NEPA's Uncertainty Principle in the Federal Legal Scheme Controlling Air Pollution From Motor Vehicles
The need to protect the public from the serious adverse health effects of motor vehicle emissions has been recognized as an important public health goal since the 1960s. Evidence of adverse health effects associated with vehicle emissions of carbon monoxide (CO), benzene, ozone, and lead was the primary driving force behind the enactment of the Air Quality Act of 1967, which set in motion the federal regulation of tailpipe emissions from motor vehicles. The environmental impacts of highways were also cited as a major factor behind the enactment in 1969 of the National Environmental Policy Act (NEPA). The growing pall of pollution that shrouded most large U.S. cities contributed to the groundswell for action that lead President Richard M. Nixon to call for enactment of what became the Clean Air Act (CAA) of 1970, and the leadership of the U.S. Senate Air Pollution subcommittee to add air pollutant control provisions to the 1970 Amendments to the Federal-Aid Highway Act (Highway Act). Together, these three statutes provide the framework for all federal efforts, and most state programs, to protect the public from the health effects of vehicle emissions.
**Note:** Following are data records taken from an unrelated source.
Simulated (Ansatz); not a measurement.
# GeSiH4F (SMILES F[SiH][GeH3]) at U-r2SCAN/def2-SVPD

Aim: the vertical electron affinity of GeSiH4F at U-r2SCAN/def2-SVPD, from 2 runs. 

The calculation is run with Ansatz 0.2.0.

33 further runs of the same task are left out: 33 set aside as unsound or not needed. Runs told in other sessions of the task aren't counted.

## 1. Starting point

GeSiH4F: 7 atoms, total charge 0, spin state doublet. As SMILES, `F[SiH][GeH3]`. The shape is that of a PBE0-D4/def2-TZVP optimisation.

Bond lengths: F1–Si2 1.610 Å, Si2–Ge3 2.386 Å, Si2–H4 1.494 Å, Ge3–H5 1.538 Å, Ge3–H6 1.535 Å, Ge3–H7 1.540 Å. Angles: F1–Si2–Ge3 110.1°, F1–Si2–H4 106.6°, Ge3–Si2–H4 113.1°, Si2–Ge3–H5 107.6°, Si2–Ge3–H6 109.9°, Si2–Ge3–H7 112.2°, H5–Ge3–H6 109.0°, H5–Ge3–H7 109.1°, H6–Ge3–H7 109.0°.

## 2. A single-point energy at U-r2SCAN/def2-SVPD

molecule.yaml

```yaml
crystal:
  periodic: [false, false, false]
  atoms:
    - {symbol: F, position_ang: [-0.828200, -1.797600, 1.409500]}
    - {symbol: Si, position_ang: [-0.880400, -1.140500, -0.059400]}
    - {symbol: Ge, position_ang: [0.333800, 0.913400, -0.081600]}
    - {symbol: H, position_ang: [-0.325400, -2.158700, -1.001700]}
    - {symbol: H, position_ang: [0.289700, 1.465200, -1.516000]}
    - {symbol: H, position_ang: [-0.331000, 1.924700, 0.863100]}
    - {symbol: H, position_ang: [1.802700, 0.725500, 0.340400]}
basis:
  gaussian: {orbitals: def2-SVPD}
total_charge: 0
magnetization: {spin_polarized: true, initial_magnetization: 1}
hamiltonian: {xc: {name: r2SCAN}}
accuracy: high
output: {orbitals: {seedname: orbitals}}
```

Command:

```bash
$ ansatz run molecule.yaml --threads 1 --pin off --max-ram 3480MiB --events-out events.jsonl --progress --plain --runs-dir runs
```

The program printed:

Despite the enactment after NEPA of broad, regulatory statutes aimed at controlling emissions from motor vehicles and mitigating the adverse environmental effects of highways, NEPAcontinues to play an important role in decisions affecting the assessment and mitigation of impacts attributable to air pollution from vehicles and highways. One of NEPA's most important contributions may be the rule that requires agencies to fill major data gaps by obtaining new information needed to provide meaningful consideration of the comparative impacts of alternatives.